Alhassen said she has always been obsessed with the subtle ways Muslims have embodied their identities in America. What made her presence in the writers room so valuable was her intimate knowledge of the conversations Muslims weren’t having, like those regarding porn. “Some might ask, ‘Why would you tell folks about that?’ No, we’re talking to each other about it.”

This is where Ramy shines—it is utterly ready to go there. Many fellow Muslims aren’t yet. “I call it piety policing,” Alhassen said. “Performative policing. We are obsessed with the external manifestations of our faith practice, but I think if you truly do place your trust in God, then the judgment of others should melt away.”

Experiencing my religion through the lens of someone who doesn’t trust me is how I’ve internalized Islamophobia.

As a critic herself, Alhassen understands why Muslims get defensive over how they are portrayed—even when portrayed by other Muslims. But she said that doesn’t really affect how the show is made. “Do we have in mind what people are going to say? Yeah. We saw the reaction to Season 1, but are we constricted by that? I don’t think so.”

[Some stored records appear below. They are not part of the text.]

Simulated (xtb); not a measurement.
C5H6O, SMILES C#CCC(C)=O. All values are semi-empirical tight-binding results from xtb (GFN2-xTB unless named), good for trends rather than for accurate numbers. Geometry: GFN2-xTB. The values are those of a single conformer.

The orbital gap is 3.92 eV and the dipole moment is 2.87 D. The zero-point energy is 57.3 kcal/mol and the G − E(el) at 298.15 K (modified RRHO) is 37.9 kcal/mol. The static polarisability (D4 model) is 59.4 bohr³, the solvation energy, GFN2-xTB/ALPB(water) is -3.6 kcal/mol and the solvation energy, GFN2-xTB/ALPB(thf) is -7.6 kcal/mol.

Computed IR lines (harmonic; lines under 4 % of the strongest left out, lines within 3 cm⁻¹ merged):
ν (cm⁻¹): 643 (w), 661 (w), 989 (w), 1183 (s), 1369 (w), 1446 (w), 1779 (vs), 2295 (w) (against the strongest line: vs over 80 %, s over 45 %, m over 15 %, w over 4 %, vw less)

“I think that’s why ‘representation’ feels so hollow, because you can’t just put a character out there and the community will think that’s enough. People are craving full characters in a full story,” she said. “There are other communities that have fought really hard to be in this place, and so there [are] a lot more of their stories out there. So we’re on that journey.”

This puts Youssef is in an untenable position. He not only has to write a compelling show with sophisticated characters but also reluctantly play ambassador for all Muslims, no matter how much he refuses to. It’s a position many of us can relate to but none of us can ever fulfill. So why do we continue to pass that mantle among ourselves?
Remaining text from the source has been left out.